We wish to make a desktop application that searches a locally packaged text database that will be a few GB in size. We are thinking of using lucene.
So basically the user will search for a few words and the local lucene database will give back a result. However, we want to prevent the user from taking a full text dump of the lucene index as the text database is valuable and proprietary. A web application is not the solution here as the Customer would like for this desktop application to work in areas where the internet is not available.
How do we encrypt lucene's database so that only the client application can access lucene's index and a prying user can't take a full text dump of the index?
One way of doing this, we thought, was if the lucene index could be stored on an encrypted file system within a file (something like truecrypt). So the desktop application would "mount" the file containing the lucene indexes.
And this needs to be cross platform (Linux, Windows)...We would be using Qt or Java to write the desktop application.
Is there an easier/better way to do this?
[This is for a client. Yes, yes, conceptually this is bad thing :-) but this is how they want it. Basically the point is that only the Desktop application should be able to access the lucene index and no one else. Someone pointed that this is essentially DRM. Yeah, it resembles DRM]
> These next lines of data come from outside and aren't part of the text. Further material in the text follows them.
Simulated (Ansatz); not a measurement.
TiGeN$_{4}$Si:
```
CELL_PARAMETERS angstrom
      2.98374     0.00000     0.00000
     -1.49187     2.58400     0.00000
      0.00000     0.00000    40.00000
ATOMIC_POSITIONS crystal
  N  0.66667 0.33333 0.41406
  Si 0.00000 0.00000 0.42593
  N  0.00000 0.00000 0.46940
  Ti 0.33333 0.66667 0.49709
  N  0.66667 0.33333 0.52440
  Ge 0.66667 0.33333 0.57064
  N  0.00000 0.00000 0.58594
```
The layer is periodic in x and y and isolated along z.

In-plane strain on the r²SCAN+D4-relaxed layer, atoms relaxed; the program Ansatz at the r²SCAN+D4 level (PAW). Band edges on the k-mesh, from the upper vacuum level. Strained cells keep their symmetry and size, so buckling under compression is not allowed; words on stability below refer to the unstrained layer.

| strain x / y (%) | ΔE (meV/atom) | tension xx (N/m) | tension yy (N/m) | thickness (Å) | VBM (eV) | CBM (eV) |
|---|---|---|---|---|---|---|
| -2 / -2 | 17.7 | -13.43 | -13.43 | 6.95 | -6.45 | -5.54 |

The problem here is that you're trying to both provide the user with data and deny it from em, at the same time. This is basically the DRM problem under a different name - the attacker (user) is in full control of the application's environment (hardware and OS). No security is possible in such situation, only obfuscation and illusion of security.
While you can make it harder for the user to get to the unencrypted data, you can never prevent it - because that would mean breaking your app. Probably the closest thing is to provide a sealed hardware box, but IMHO that would make it unusable.
Note that making a half-assed illusion of security might be sufficient from a legal standpoint (e.g. DMCA's anti-circumvention clauses) - but that's outside SO's scope.